What is a food coop? The first time I saw that written down I was seriously confused. A food coop? Of course, I pronounced it coop like a chicken coop. Logical right?


Well, it’s actually called a food co-op, or a food co-operation. It took me awhile to finally join one because I had to go pick up the food on a Saturday morning! I wasn’t going to let anything get in the way of my Saturday morning, especially some lousy produce. I finally caved, though, and I am so glad that I did.

So, what is a food co-op? Here’s how I like to explain it: A whole bunch of people get together and buy a bunch of fruits and vegetables in bulk straight from where it grows. This makes it cheaper in two ways, 1- there is no middle man, and 2- buying in bulk is almost always cheaper. Now, the people that “get together” usually don’t physically get together. Usually you can sign up for a food co-op online. Many food co-ops get local produce, but not all of them do. Sometimes, most of the food is local, but not all of it. Check with your food co-op to find out more about where the food comes from.

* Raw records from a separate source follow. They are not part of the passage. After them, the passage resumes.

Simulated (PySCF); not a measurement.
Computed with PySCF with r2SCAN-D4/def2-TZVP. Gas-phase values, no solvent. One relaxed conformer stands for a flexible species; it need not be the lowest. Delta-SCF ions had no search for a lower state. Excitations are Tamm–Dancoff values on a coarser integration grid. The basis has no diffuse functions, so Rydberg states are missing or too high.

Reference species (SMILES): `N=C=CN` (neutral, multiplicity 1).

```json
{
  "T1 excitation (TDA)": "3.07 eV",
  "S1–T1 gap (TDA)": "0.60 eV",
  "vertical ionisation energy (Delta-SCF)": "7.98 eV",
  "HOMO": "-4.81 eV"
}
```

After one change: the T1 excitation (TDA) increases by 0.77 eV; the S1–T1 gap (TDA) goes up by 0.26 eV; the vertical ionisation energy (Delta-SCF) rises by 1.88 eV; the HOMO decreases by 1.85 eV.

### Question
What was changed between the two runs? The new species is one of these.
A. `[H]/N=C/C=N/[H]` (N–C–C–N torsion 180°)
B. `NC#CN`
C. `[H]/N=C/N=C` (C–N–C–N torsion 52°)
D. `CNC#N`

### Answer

If you are dedicated to buying only local produce, another great option is a CSA. CSA stands for Community Supported Agriculture. Basically, you give money to a farm in your area at the beginning of the growing season (this gives them the money they need at the beginning to buy seeds, equipment, etc.). Later, when the fruits and vegetables are harvested, you get to take home a specified amount every week, every other week, or every month. This option is typically more expensive than a food co-op, but you can guarantee that the produce is local and/or organic.


To find a food co-op in your area, just google “food co-op + your state”. There are 3 main food co-ops in my state, with a few smaller ones. The 3 main food co-ops have locations all over the state. One of them guarantees local produce. From my food co-op, I buy one share of produce every 2 weeks. It costs $32 and is plenty for my family of four for a whole month. If you are looking for a CSA, just google “CSA + your state.”


Now that I’ve gone on and on about yummy produce, let me give you the recipe for the day. This one is over $5, but it’s still “about” $5, especially if you get your produce cheaper because you have a food co-op!

Chef Salad, $5.50

½ head of chopped iceberg or romaine lettuce ($1.25)

½ lb. cubed deli ham, chicken, or turkey ($2)

2 sliced hard boiled eggs ($.20)

2 sliced carrots ($. 30)

1 sliced cucumber ($ .50)

1 sliced tomato ($ .75)

½ C of your favorite salad dressing. ($ .50)

Toss all ingredients except the dressing together. Pour salad dressing over and serve. Feel free to add some extra cheese if you have some, but the cheese does put it over my “about” $5 limit.